U Zaw Htay, who served as spokesperson for Myanmar’s ousted National League for Democracy (NLD) government and attracted the military’s ire after the 2020 election with his retort that those casting doubt on the NLD’s poll victory were “committing political suicide”, died of a heart attack in Naypyitaw on Monday. He was 48.
A one-time army major, he had earlier served as the spokesperson for President U Thein Sein, who took office in 2011, while working as the director of the President’s Office.
When the NLD took power in 2016, U Zaw Htay was appointed government spokesperson and director general of Daw Aung San Suu Kyi’s State Counselor’s Office.
When the military and its proxy Union Solidarity and Development party (USDP) and their allies accused the NLD of breaching electoral laws and the Constitution in the wake of the 2020 election, U Zaw Htay rejected their claims. He said the accusations were “the acts of those who can’t accept defeat,” insisting that those who cast votes knew best about the election result and for whom they voted.

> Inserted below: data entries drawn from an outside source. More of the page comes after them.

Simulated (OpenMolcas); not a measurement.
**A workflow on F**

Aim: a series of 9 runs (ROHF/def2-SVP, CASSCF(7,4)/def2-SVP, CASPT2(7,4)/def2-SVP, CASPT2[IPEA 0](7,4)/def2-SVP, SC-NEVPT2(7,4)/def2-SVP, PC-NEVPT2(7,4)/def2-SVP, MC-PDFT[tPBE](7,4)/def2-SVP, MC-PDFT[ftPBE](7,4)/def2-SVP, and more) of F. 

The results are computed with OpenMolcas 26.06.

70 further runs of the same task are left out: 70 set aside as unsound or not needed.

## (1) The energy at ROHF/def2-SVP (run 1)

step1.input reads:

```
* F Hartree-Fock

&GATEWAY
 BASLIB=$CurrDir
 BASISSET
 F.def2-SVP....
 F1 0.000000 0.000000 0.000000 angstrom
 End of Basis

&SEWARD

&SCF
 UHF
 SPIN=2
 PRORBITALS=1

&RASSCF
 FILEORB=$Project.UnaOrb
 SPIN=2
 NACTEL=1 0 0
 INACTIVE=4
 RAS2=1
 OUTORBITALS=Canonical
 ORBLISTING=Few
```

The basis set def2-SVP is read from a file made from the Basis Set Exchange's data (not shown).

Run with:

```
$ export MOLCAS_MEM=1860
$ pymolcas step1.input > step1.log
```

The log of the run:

“I would say those who are making false accusations are committing political suicide,” he said during a press conference in early January 2021.
It turned out to be his last press briefing; the military staged a coup on Feb. 1 of that year, citing alleged massive electoral fraud by the NLD. The takeover was met with nationwide protests and sparked social and political unrest that the regime has proven unable to contain.
Following the coup, U Zaw Htay was detained by the regime for several months, probably for his comments about the election.
He was later freed but lived under tight scrutiny.
When the Rohingya issue broke out in 2012, U Zaw Htay said, as the spokesperson of U Thein Sein’s administration, that the problem was not as simple as it was being portrayed to be, involving territorial claims and other issues. He was denounced for the comment by activists at home and abroad.
His appointment as spokesperson for Daw Aung San Suu Kyi’s government also met with skepticism from within the ranks of the NLD in the early days, given his military background and service in the previous military-proxy U Thein Sein administration.
But he proved himself to be among a handful of democratically reform-minded ex-military officials in Daw Aung San Suu Kyi’s government, eventually earning praise from his former critics.
He also seemed to be happy working under the NLD. In late 2020 when one of The Irrawaddy’s editors asked him what he thought of Daw Aung San Suu Kyi and her government, especially as a former military official working for them, he replied, “She treats us as human beings. That’s different from the generals we used to work for in previous governments.”